In-kind contributions are defined as eligible non-monetary resources that external eligible partners provide to eligible projects. The CFI considers all contributions made by an eligible institution to a project to be a cash contribution.

CFI will recognize eligible infrastructure items involving in-kind contributions at fair market value. In-kind contributions must be eligible contributions in the acquisition and development of infrastructure. In-kind contributions to the operating costs of research will not be accepted. In-kind contributions may include, in whole or in part, the value of capital items (e.g. equipment and facilities) that eligible external partners donate to the eligible institution. The value, in whole or in part, of certain non-capital eligible items that are needed to bring the infrastructure into service, such as professional services and training, may also be included as in-kind contributions.

Pricing obtained through multiple quotations, competitive bid or Sole or Single Source Certification for each item must be submitted to the CFI, and once the itemized list has been compiled, ORS will include it in the application to be submitted to the CFI for consideration.  Included in this submission is any in-kind contribution made by vendors.

Fair Market Value Defined

CFI defines fair market value as:

“The price that would be agreed to in an open and unrestricted market between knowledgeable and willing parties dealing at arm’s length who are fully informed and not under compulsion to transact. The fair market value is the price an institution would normally be expected to pay in such circumstances, after normal and educational discounts, but prior to consideration of any special CFI discount that may be offered as a contribution towards a CFI-funded project.”

Strategic Procurement Services will advise as to how fair market value can be assessed.

Valuation Method

The valuation method depends on the nature of the item. In some cases, the fair market value of the item is known. In other cases, the value must be assessed using commonly accepted methods.

Information regarding special requirements and documentation practices for the valuation process are outlined in Section 6.5 of the Policy and Program Guide (PDF).

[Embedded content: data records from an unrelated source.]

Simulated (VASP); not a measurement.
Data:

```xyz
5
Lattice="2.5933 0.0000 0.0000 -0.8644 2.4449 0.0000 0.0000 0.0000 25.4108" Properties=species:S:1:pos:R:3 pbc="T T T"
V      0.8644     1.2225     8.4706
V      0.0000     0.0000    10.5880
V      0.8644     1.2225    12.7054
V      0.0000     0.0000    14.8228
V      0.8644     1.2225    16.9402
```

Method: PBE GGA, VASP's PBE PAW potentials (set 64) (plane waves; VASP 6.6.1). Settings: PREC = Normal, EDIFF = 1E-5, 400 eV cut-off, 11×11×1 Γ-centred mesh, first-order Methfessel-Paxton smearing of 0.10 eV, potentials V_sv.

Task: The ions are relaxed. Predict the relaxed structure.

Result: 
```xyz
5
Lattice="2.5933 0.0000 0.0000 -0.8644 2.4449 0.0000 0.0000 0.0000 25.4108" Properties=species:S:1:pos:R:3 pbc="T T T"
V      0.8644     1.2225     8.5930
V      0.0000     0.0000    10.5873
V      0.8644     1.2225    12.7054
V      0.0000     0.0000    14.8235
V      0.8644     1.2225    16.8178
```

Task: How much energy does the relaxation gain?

CFI has two in-kind contribution categories :

Individual in-kind contributions less than $100,000

Individual in-kind contributions between $100,000 and $500,000 that represent 10% or less of total eligible product costs
Individual in-kind contributions between $100,000 and $500,000 that represent more than 10% of total eligible project costs

All individual in-kind contributions larger than $500,000

In order to satisfactorily assess and support the valuation of in-kind contributions, Strategic Procurement Services requires that both educational discounts and special discounts are clearly identified on supporting documentation provided by vendors through the purchasing and tendering processes.

The only way to ensure fair market value of funds expended, is to compare values quoted by competitors and assess these for reasonableness.  This is particularly important for Category 2 in-kind contributions.